Lets have a closer look at the term "innovation":
"Make changes in something established, esp. by introducing new methods, ideas, or products"
Chew on that for a second. Think Enterprise Software innovation and notice how easy it is to interpret it differently depending on where you hail from?
For the new chap on the block "something established" should mean the established ways of their potential customers. I.e. an opportunity to innovate on how the end user delivers value using IT.
The established folks (or the new with an "established" mindset) could easily think that "something established" means "established technology and products". I.e. a need to enhance existing products without bothering the end user.
Both interpretations can arguably be useful for the end user. But only until a certain point, the latter, refining and making it easier to consume old technology, will have a rapidly diminishing value gain, in the end have no gain at all. What is the gain of upgrading from ERP x.1 to ERP x.2 these days? What about the amounts spent on UI experts and labs, does it feel like well spent (my) money?
The propensity to focus on bettering established products instead of challenging how things are done at the end user and do something innovative about that, is also influenced by a closeness to the market: End users are not often willing to change their ways until they have to, so when asked by the marketing people of the established vendors they tend to define their needs based on existing ways and products.
[See "The innovator's dilemma" by Clayton M. Christensen for more on that.]
Hence the two general innovation strategies of the Enterprise Software industry:
1. Spray paint.
Upgrade old stuff, tweaking of anything in existence, tinkering with new features, UI work to make it look better, add more reports (say BI) - spray painting for short.
[Thanks again to Vinnie who coined the phrase "'Spray Painters' of the New Renaissance" on page 12 in his new (and great!) book "The New Polymath" (more about that in a later post).]

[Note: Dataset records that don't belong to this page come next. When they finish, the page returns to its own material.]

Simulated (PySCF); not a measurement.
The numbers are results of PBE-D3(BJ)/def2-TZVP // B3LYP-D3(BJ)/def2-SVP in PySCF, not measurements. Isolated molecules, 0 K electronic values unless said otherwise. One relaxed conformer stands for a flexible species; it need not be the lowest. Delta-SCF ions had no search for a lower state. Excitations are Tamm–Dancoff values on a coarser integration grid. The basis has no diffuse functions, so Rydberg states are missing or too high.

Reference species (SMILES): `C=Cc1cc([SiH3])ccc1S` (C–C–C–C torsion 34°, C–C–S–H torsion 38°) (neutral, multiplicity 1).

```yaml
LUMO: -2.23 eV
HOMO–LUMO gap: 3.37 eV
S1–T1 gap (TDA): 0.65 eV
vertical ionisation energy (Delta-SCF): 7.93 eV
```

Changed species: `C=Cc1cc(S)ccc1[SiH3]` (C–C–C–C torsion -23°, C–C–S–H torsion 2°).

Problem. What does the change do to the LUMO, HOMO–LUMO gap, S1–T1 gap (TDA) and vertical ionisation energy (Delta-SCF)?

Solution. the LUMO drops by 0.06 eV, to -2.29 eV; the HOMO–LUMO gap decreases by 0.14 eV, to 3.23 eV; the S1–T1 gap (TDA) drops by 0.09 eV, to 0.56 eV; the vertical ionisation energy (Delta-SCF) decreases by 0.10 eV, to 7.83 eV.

Spray painting has long been the daily "innovation" path for the established, but lately a new "innovation" option has emerged, both for the establishes and for many new vendors:
2. Fast food.
Take a cue from the restaurant business, make the product(s) easier to consume: On demand, in the cloud, cheaper, faster, simpler, SaaS - the fast food strategy.
SaaS with relish.
Sadly enough, easy scaling and the lure of easier consumption entices many a new entrant to act as if they were established, often with initial good results. But soon the fast food chains will be established and the consumers will wake up to their real need; deliver better value, not only engage in gluttonous, cheap and easy consumption of the old ancillary tools.
The dilemma for the new is often that their backers (see VCs) have a well established "truth" of "never try to change user behaviour". A rather sensible attitude per se, but a disaster for real innovation if one wants something truly new and disruptive for the long run.
The dilemma for the established is the inevitable cannibalisation; if they were to innovate on the ways their customers delivers (IT supported) value it would question their existing products and threaten the cash flow.
Spray painting and fast food strategies makes much sense short term, but history has shown us time over and again that some will break the short term mould and one day make the others irrelevant. To get there one has to be truly brave and go beyond the obvious and visible. But alas, brave is not typical enterprisey :)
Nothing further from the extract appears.